Here is the exception.

java.lang.IllegalStateException: GlobalOpenTelemetry.set has already been called. GlobalOpenTelemetry.set must be called only once before any calls to GlobalOpenTelemetry.get. If you are 
using the OpenTelemetrySdk, use OpenTelemetrySdkBuilder.buildAndRegisterGlobal instead. Previous invocation set to cause of this exception.
14:12:35.926  W     at io.opentelemetry.api.GlobalOpenTelemetry.set(GlobalOpenTelemetry.java:107)
14:12:35.927  W     at io.opentelemetry.api.GlobalOpenTelemetry.set(GlobalOpenTelemetry.java:115)
14:12:35.927  W     at io.opentelemetry.api.GlobalOpenTelemetry.get(GlobalOpenTelemetry.java:85)
14:12:35.927  W     at io.opentelemetry.instrumentation.library.okhttp.v3_0.internal.OkHttp3Singletons.lambda$static$2(OkHttp3Singletons.java:43)
14:12:35.927  W     at io.opentelemetry.instrumentation.library.okhttp.v3_0.internal.OkHttp3Singletons$$ExternalSyntheticLambda2.get(D8$$SyntheticClass:0)
14:12:35.928  W     at io.opentelemetry.instrumentation.library.okhttp.v3_0.internal.CachedSupplier.get(CachedSupplier.java:31)
14:12:35.928  W     at io.opentelemetry.instrumentation.library.okhttp.v3_0.internal.OkHttp3Singletons.lambda$static$5(OkHttp3Singletons.java:86)
14:12:35.928  W     at io.opentelemetry.instrumentation.library.okhttp.v3_0.internal.OkHttp3Singletons$$ExternalSyntheticLambda5.get(D8$$SyntheticClass:0)
14:12:35.928  W     at io.opentelemetry.instrumentation.library.okhttp.v3_0.internal.CachedSupplier.get(CachedSupplier.java:31)
14:12:35.928  W     at io.opentelemetry.instrumentation.library.okhttp.v3_0.internal.LazyInterceptor.intercept(LazyInterceptor.java:27)
14:12:35.928  W     at io.opentelemetry.instrumentation.library.okhttp.v3_0.internal.OkHttp3Singletons.lambda$static$4(OkHttp3Singletons.java:79)
14:12:35.928  W     at io.opentelemetry.instrumentation.library.okhttp.v3_0.internal.OkHttp3Singletons$$ExternalSyntheticLambda4.intercept(D8$$SyntheticClass:0)
14:12:35.928  W     at io.opentelemetry.instrumentation.library.okhttp.v3_0.internal.OkHttp3Singletons.lambda$static$3(OkHttp3Singletons.java:72)
14:12:35.929  W     at io.opentelemetry.instrumentation.library.okhttp.v3_0.internal.OkHttp3Singletons$$ExternalSyntheticLambda3.intercept(D8$$SyntheticClass:0)

My code

fun init(application: Application, deviceInfo: String) {

        val config = createOtelRumConfig()
        val otlpExporter = createOtlpHttpSpanExporter(header = deviceInfo)
        val filteringSpanExporter = createFilterExporter(otlpExporter)

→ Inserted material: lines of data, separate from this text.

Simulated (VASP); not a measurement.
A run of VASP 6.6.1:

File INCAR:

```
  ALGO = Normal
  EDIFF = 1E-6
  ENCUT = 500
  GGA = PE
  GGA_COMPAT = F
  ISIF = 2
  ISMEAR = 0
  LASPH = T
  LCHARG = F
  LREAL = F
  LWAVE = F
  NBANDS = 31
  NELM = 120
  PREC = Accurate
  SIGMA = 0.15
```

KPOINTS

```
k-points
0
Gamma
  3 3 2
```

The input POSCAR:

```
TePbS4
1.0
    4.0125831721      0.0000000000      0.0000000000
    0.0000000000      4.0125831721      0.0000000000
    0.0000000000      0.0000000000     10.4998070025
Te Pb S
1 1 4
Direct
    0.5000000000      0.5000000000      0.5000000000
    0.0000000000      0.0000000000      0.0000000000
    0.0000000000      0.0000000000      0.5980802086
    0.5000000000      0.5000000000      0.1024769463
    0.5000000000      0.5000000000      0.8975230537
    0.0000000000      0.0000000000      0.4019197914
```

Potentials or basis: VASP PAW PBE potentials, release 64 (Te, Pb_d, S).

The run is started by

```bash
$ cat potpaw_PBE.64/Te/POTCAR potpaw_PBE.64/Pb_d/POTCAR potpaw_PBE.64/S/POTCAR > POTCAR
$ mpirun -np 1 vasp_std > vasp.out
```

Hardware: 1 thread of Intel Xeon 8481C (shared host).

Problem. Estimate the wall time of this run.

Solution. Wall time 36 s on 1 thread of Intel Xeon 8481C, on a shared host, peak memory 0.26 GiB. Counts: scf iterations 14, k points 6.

        val openTelemetryRumBuilder = OpenTelemetryRum.builder(application, config).apply {
            mergeResource(createResource())
            addTracerProviderCustomizer { tracerProviderBuilder: SdkTracerProviderBuilder, app: Application? ->
                tracerProviderBuilder.apply {
                    val batchSpanProcessor = BatchSpanProcessor.builder(filteringSpanExporter)
                        .build()
                    addSpanProcessor(batchSpanProcessor)
                }
            }
        }

        try {
            openTelemetryRumBuilder.build().apply {
                GlobalOpenTelemetry.set(openTelemetry)
            }
        } catch (e: Exception) {
            e.printStackTrace()
        }
    }

Looks like the GlobalOpenTelemetry.get() inside of OkHttp3Singletons is called before I setup my OpenTelemtry instance on Application class. It may happens because I initiated the koin (DI framework) before to fire the OpenTelemetry setup. I use Koin to create/provide instances of OkHttp clients and the OpenTelemetry I setup by hand in my Application class.

The GlobalOpenTelemetry.get sets OpenTelemetry.noop() and when I try to set the right instance it throws an exception and then I cant setup the OkHttp3Singletons again and I'm not able to retrieve the spans...

What I can do to handle it?

LikeTheSalad commented 3 weeks ago

Hi! OkHttp3Singletons takes care of calling GlobalOpenTelemetry.get() as you mentioned, although it does so lazily the first time the OkHttp interceptor is run. So it seems like somewhere in your application there's an HTTP request happening before the OTel RUM instance has finished initializing.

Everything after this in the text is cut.